In response the federal government stepped in, temporarily extended FDIC insurance to money market funds, and provided unlimited liquidity to the financial system. The day was saved.
What Robinhood could have done
All this background is meant to illustrate the options Robinhood had available:
- they could have contracted with a bank to sweep idle cash into an FDIC-insured deposit account and passed along the interest to their customers. If they wanted to be “good guys,” they could have passed along their entire share of the interest, which might add up to as much as 1.5% if they partnered with a particularly good bank or banks;
- they could have chartered a bank and swept idle cash into accounts at their own in-house bank, paying out as high an interest rate to their customers as their lending was able to support;
- they could have contracted with a mutual fund company like Fidelity or Charles Schwab to sweep idle cash into a third-party money market mutual fund;
- they could have registered their own money market mutual fund and swept idle cash into it, as Vanguard does.
Each of these options has advantages and disadvantages. But the disadvantage they all have in common is that they’re expensive. Using an outside bank or mutual fund means you don’t have any more interest to pay your customers than the outside firm is willing to share with you. Using an in-house bank or mutual fund would provide more flexibility but incur vastly higher start-up and regulatory costs, not something that appeals to an asset-light startup like Robinhood.

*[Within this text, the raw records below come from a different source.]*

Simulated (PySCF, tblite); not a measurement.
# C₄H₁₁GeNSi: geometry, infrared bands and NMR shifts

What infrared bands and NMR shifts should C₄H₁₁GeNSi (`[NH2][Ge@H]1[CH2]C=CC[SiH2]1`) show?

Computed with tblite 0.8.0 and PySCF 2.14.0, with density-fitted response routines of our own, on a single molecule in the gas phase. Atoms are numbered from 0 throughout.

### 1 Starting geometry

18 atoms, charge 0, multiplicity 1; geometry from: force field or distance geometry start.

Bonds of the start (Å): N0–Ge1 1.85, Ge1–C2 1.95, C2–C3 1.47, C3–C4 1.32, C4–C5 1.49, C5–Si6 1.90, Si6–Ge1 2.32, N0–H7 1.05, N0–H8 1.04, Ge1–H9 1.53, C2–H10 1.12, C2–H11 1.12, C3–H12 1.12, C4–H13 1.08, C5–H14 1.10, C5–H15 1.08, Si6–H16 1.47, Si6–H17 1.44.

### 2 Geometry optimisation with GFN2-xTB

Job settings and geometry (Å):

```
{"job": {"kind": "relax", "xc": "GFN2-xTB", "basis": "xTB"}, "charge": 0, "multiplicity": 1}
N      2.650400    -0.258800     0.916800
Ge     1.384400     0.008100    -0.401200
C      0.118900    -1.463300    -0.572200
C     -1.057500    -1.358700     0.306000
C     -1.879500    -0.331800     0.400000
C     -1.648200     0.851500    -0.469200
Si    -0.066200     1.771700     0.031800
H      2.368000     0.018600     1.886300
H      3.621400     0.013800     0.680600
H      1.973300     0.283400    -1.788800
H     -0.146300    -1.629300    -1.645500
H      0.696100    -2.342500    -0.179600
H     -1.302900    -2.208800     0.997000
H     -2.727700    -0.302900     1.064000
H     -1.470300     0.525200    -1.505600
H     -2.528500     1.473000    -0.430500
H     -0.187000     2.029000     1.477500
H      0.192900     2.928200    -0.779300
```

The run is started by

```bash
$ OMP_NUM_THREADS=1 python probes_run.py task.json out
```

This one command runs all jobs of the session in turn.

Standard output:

What Robinhood was thinking
So, they got clever. If they could create an account under the auspices of their brokerage, then the cash would be SIPC-insured just as it is today. Short-term treasury rates aren’t quite at 3% yet, but you could imagine a blend of short- and long-term treasuries that gets you within spitting distance, which you could then top up with MasterCard interchange fees from the debit card and your investors’ capital as needed, at least until it ran out.
Put this way, you can see why the CEO of SIPC was skeptical of the project: if Robinhood wants to guarantee the value of deposits from loss, then they need a bank charter and FDIC insurance, while if they want to pass along the performance of actual securities then the money is being invested and the SIPC doesn’t insure the value of investments from losses.
Conclusion
There are two ways to think about the interest a depositor receives. On the one hand, it’s the price banks pay for the money they need to lend out: a bank is willing to pay depositors 3% on a 10-year CD if it can loan out that money at 5%.
The other way to think about the interest a depositor receives is that it’s “what’s left over.” A bank that lends out money at 5% and pays 3% of that in broker commissions and overhead only has 2% left to pay to depositors.
As a thought exercise, forget the 3% offered by Robinhood. Why doesn’t some bank decide to pay depositors 10% on their balances? They’d immediately attract hundreds of millions of dollars in deposits and become one of the largest banks overnight, crushing their competitors.
Well, it’s because no bank has 10% left over after expenses. Any bank that tried it would immediately deplete their capital reserves and the FDIC would have to step in to bail out their customers.
Whom amongst us doesn’t have a brilliant strategy to turn a small fortune into a large fortune? If Robinhood thinks they can return 3% to depositors after paying their expenses and providing their investors with an expected return on capital, they’re welcome to try.
City Boy says
Thanks for the analysis. Is the Vanguard MM fund SIPC insured? If yes, how is this different?
indyfinance says
City Boy,
Good question. The Vanguard money market fund is SIPC-insured in that if Vanguard mishandles your shares in the fund in some some way through fraud or error you’ll be protected by the SIPC. However, the value of the fund is not insured. Instead, it holds government securities which are themselves backed by the full faith and credit of the US government. The FDIC is also backed by the full faith and credit of the US government, so they’re similar in that sense.
The difference between Robinhood and Vanguard is that Vanguard went to the trouble of actually creating the money market fund, writing a prospectus, buying securities, and floating shares. As I point out in the post, Robinhood *could* have done that, but launching a mutual fund (a money market fund is a type of mutual fund) is expensive, and I don’t think Robinhood currently has the resources or interest in launching their own proprietary mutual funds. They also could have piggy-backed on someone else’s fund, but then they’d have no opportunity to pay out the interest rate they advertised on deposits, since there are not currently any money market funds paying out the interest rates they advertised.
—Indy
Smitty says
People are giving far too much credit to SIPC insurance. The insurance fund is industry funded and relatively small compared to FDIC, which is effectively Treasury credit. Had this gone through, this product had significant potential to blow up SIPC coverage. The guys at Robinhood are clowns for thinking this would fly with regulators.
indyfinance says
Smitty,
I agree that they were not well-advised by whoever put together this scheme.